“Novgorod” comes from the Old Church Slavonic Новъ and Городъ, and literally translates as “new city”. Although Veliky Novgorod means “Great New City”, the name is somewhat misleading as it is one of the most important historical cities in Russia. The historical importance of Veliky Novgorod was officially recognised in 1992 when it was granted the status of a UNESCO World Heritage Site. Visitors to the city can enjoy spectacular views of the Volkhov river and Lake Ilmen in the distance from the Kremlin walls. Major sights include the 11th century St. Sophia Cathedral, the Kremlin and the Museum of Wooden Architecture.
Veliky Novgorod was founded in 859 and holds such historical significance because each stage of its development coincides with the major periods of the foundation of the Russian state. It is thanks to Novgorodians that the Rurik dynasty was created because, in the early stages of Rus, Novgorodians invited the Scandinavian Prince Rurik to keep law and order in the city. In 882, Rurik’s successor, Oleg of Novgorod, conquered Kiev and founded the state of Kievan Rus.

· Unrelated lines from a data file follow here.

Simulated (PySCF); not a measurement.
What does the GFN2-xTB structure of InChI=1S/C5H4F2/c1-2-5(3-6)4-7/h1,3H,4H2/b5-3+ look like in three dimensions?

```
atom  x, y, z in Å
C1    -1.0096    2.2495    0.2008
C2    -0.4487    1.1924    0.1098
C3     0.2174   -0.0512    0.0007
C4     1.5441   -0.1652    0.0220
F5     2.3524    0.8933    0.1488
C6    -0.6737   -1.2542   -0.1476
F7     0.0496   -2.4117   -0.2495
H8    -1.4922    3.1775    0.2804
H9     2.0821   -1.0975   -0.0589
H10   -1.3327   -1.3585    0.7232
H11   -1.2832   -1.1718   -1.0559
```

The Novgorod Republic was created in 1136 when citizens rejected their prince Vsevolod Mstislavich. It was only at the end of the 15th Century that the Novgorod Republic was annexed to the Moscow Principality, thereby resulting in the united Russian state.
Things to see in Veliky Novgorod
A trip to Novgorod is not complete without a visit to the Kremlin. Walking over the bridge above a moat encircling the fortress, you certainly feel safe once you are inside the kremlin walls. Once inside, you will be struck by Russian sculptor Mikhail Mikeshin’s grand monument to the Millenium of Russia which celebrates Russia’s vast history. From Prince Rurik to Peter the Great, the monument represents different periods of history up until the first quarter of the 18th Century. It is fitting that this monument is situated in Novgorod which has played such a great role in the foundations of the Russian state. Opposite the monument stands St. Sophia’s Cathedral which was built in the 11th Century and is one of the earliest stone structures of Northern Russia. Inside the cathedral you can see the Icon of the Mother of the Sign which is believed to have miraculously saved Novgorod from an attack by the Suzdalians in 1196. I recommend that you climb the steps to walk along the top of the Kremlin walls to enjoy spectacular views of the city and the river Volkhov.
In stark contrast with the grandeur of Novgorod’s Kremlin, the Musuem of Wooden Architecture built in 1964 gives visitors an interesting insight into the life of the peasantry. The museum contains over 20 buildings including a wooden church, houses and shops. You should not miss out on tasting the freshly brewed Kvas at the museum, (it’s definitely a highlight!)
There is no doubt that a trip to Veliky Novgorod will transport you back in time to the earliest stages of Russia’s history. So what are you waiting for?